XML Packaging Working Group Charter

This [DRAFT!] charter is written in accordance with section 3.2.2 of the W3C Process.


Table of Contents

  1. Mission Statement
  2. Scope
    1. Collection
    2. Association
    3. Compression
    4. Dynamic Creation and Incremental Processing
    5. Packaging
  3. Criteria for Success
  4. Duration
  5. Deliverables
  6. Release Policy
  7. Milestones and Schedules
  8. Dependencies with other W3C Groups
  9. Coordination with External Groups
  10. Confidentiality
  11. Intellectual Property Rights Policy
  12. Communication and Meeting Mechanisms
  13. Requirements for Participants


1. Mission Statement

There is a great need for a general purpose packaging mechanism for XML and related files. Consider the following five use cases:

Average User: Has an XML document, a DTD, unparsed (binary) entity files and a stylesheet. He would like to collect, describe relationships between files, compress and package the files together for easier transmission over the web.
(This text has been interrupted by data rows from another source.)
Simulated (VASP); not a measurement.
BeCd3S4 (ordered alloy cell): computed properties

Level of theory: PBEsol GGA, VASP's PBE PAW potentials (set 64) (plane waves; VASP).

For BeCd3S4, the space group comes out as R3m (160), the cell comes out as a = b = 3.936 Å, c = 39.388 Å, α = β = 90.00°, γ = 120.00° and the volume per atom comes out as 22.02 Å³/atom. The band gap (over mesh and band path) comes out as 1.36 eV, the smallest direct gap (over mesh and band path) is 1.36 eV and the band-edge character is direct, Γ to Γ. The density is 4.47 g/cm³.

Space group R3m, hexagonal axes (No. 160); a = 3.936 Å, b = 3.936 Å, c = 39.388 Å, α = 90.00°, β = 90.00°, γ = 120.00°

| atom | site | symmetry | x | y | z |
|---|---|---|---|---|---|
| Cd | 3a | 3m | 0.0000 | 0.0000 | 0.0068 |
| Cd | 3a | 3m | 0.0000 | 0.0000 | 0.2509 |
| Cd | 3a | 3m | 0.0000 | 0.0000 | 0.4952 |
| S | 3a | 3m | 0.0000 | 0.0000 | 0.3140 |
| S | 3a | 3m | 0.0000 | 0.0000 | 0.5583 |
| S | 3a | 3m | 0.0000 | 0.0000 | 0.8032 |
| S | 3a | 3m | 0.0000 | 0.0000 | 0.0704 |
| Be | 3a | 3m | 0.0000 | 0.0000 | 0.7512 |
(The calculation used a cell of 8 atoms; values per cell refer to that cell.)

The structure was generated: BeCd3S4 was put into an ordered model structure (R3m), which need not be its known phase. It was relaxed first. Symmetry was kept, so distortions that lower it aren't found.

SVG: It has to write out any image data (raster) as separate files, along with web font files for any fonts used in the document. Thus, one Application file can turn into dozens of files when exported as SVG. For large SVG files, compression becomes very important to keep the size down, for faster network transmission. SVG files tend to compress well.

Content Protection: A key issue for many is encryption and authentication. They may want to use a proprietary encryption scheme and encrypt the content files while leaving the packaging structure as is in order to retain direct access to the content files. The same scenario could be applied for authentication.

Long Term Storage: The need is to save the content and associated metadata such that the entire unit can be resurrected into the appropriate Databases and file managers. It should have the means to attach authenticity or digital signatures, so there is a means of proving it is the sole source for this document/unit of information. The information has to be stored up to 50-75 years and needs to be able to withstand a legal challenge that the data is what was sent to customers, suppliers, etc.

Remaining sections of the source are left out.